Dear Editor,
In light of recent letters to the editor I would like to take this opportunity to further express my feelings concerning the latent meaning of the Confederate flag.
A letter by Richard Schmid claimed that by removing the Confederate flag on grounds of its checkered past, all flags should be eliminated.
I will agree that some crime or act with negative implications was probably committed under the banner of every flag used in the world today. The difference is that these flags represent a multitude of ideas and feelings spanning a long breadth of time and they don’t have the primary negative contemporary connotation that the Confederate flag does.
The four odd years that the Confederate flag was flown was a time when the fundamentally intrinsic values of personal freedom and human moral considerability were being called into question. It was the banner of a rogue nation hell-bent on perpetuating human oppression.
The fact of the matter, is that we live in a world teeming with cultural, societal and historical meaning.
The swastika has been used for over a thousand years as a symbol of good luck and the Hindu god Ganesha. But no one thinks of these things now.
You may decide that you want the Confederate flag to represent something wholesome, but such decisions don’t accurately represent the world in which we live. If you wanted to start a national “The Confederate Flag is Not a Symbol of Hate” campaign then you would have my support, but as of now hate is exactly what this flag represents.

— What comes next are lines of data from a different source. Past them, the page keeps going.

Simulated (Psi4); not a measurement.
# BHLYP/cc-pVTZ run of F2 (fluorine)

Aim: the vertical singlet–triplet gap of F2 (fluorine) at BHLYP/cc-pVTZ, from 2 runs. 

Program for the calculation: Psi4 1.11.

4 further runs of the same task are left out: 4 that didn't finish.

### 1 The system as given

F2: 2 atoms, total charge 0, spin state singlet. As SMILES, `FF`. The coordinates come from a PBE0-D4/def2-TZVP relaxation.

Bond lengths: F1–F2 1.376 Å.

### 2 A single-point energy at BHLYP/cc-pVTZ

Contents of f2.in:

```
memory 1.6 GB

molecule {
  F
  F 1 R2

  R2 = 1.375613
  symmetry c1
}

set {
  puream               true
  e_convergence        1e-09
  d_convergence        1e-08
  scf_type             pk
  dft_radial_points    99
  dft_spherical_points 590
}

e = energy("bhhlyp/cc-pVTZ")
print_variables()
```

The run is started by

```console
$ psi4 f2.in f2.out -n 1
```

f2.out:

The two most widely used symbols of the KKK are the Nazi Swastika and the Confederate Flag.
Why do they use these? Do you think they feel there is any ambiguity in these symbols? If I were to walk around with a swastika branded on my forehead I doubt anyone would see me and think, “That guy really likes the Hindu god Ganesha!”
Symbols such as the Nazi Swastika and the Confederate Flag do have a place in our society. They should be relegated to live forever within the pages of history books.
I am very proud of being from the South, but the banner I have always flown is the Stars and Stripes not the Stars and Bars.
And one more thing, the latent hostility expressed in such comments as, “move out with your friend to California,” is exactly the sort of antiquated insensitivity I am referring to.